Giovanni Coco
Plantarium
The Garbatella and its flora are a well-kept Roman secret. It is an exotic and unique neighbourhood – founded in February 1920, so next to its centenary – known for its architecture based on lots, a particular kind of public housing with buildings designed according to “Barocchetto romano” style and to English Garden City Movement model.
The neighbourhood is an un-imitated little urban island, with the highest ratio, in Italy of those years, between built-up surface and “private” green spaces, that are, for generations, social sites and still live on only thanks to the care of its residents.

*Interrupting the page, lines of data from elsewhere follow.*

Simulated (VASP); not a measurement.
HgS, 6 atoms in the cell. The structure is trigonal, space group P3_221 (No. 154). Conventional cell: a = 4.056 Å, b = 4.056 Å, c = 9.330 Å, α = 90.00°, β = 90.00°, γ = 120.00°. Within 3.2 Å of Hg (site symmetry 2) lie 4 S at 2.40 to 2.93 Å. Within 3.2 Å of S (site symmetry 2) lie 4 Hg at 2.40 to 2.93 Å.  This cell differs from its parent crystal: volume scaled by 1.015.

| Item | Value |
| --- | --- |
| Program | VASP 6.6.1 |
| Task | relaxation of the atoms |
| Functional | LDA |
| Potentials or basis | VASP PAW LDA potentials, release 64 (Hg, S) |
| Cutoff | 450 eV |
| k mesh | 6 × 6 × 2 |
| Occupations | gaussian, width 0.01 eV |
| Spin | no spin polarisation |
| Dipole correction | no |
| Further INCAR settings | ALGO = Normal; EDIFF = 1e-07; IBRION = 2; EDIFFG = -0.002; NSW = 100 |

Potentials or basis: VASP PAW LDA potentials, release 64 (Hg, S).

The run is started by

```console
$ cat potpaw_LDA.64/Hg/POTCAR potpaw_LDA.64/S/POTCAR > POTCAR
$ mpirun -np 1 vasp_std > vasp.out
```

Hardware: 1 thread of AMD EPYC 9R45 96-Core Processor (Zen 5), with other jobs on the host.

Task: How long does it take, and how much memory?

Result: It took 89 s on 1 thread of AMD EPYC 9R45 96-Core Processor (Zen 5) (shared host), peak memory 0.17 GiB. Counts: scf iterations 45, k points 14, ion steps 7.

Hence the choice to photograph plants, because they represent a kind of aesthetic, behavioral, architectural and vegetational exoticism of the entire physical place.
With this series I want to offer a glimpse of this treasure unveiling the neighbourhood’s flora and vegetations – its enthralling green spaces. Trying to preserve its mystery while giving movement to still life.
Short Bio
Born in Sulmona, Italy, 1973.
I started to take pictures because my father was an amateur photographer. His photos surrounded me since I was a kid – they were everywhere, on the tables, in the closets, in the bookcases. He used to bring me in his dark room and he encouraged me to use it and his cameras. It was inevitable to approach photography so I started taking pictures very soon. It was like a game, for years, but in 2004, when I started to confront myself with a story which involves me in an emotional way, the Monia’s project, I realized that the camera was a powerful medium to observe and get in touch with the world and a tool to communicate my own view of the world around me in the most immediate way.